A Gentleman's guide to leather
this guide will help you make an informed buying decision.
Leather has always been a luxury material used in a wide variety of men’s goods from bags to shoes and belts to gloves. With so many varieties available, each with their own characteristics, this guide will help you make an informed buying decision.
Leather quality is determined by the overall durability of it and the lack of blemishes. These two factors will determine whether it’s a first grade, second grade, third grade, or fourth grade quality leather.
First grade quality leather comes from the lower back of the animal and only makes up 13% of the hide. It has all the qualities manufacturers want for their higher end pieces and it only makes up a small portion of the animal. Therefore, it commands a higher price.
Second grade leather is very close to first grade leather but makes up for 30% of the hide. It comes from the around the buttock and centre back of the animal. Most leather bags and jackets are crafted out of second grade leather.
Third grade leather comes from the rib area of the animal and makes up for 32% of the hide. So, between second grade and third grade, we see about 62% of the hide being available.
Fourth grade leather makes up about 25% of the hide and it comes from in and around the leg area of the animal, together with the neck and the head. As a result, this grade of leather is rather difficult to work with.
To understand the different types of leather, the layers need to be analyzed. When leather is described to be full grain, it is the highest quality grade of leather money can buy. It comes from the top layer of the hide and includes all the natural grain. It is more expensive for manufacturers to buy and more difficult for them to work with.
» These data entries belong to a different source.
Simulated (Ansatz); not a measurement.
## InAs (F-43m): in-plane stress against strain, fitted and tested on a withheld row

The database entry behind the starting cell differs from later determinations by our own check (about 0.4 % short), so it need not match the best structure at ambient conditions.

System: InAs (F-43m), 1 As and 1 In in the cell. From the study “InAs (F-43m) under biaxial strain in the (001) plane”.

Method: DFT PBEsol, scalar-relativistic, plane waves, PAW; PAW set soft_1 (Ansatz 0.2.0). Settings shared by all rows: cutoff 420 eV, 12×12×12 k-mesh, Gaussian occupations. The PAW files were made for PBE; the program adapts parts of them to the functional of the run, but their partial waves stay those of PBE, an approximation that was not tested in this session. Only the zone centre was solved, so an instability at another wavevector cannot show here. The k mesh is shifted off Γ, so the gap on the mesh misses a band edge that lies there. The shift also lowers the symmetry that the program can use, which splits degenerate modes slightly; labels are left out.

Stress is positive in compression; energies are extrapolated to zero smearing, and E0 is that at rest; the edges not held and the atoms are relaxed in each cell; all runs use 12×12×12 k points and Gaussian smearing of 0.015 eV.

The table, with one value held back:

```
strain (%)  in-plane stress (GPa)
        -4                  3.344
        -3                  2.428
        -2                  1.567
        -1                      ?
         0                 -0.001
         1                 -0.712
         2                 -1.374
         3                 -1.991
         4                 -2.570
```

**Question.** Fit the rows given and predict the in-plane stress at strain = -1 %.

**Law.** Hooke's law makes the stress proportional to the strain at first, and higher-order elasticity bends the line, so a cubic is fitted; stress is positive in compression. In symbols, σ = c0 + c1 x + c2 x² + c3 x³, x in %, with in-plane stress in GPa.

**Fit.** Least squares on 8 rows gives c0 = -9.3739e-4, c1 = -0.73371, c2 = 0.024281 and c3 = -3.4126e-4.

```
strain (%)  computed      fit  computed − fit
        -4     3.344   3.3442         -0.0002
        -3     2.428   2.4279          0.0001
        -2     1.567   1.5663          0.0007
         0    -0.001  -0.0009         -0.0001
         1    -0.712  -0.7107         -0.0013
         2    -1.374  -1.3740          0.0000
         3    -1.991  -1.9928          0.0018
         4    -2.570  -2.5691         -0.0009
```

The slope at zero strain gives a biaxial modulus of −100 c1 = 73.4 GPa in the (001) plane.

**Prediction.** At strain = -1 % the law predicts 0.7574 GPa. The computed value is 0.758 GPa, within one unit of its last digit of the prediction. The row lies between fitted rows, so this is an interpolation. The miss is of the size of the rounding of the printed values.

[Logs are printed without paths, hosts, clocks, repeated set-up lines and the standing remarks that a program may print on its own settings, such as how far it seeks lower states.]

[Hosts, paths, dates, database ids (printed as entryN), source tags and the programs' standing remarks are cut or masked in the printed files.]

Then we have top grain, which refers to the process of sanding away the natural grain from the top surface of the leather. Imitation grain gets stamped into the leather to give a more uniform look, but no genuine grain remains.
Genuine leather is mostly made of the corium. This means that the lower layers of the hide are stripped off. At times, genuine leather may also be mixed with leather scraps and artificial materials coupled with bonding agents.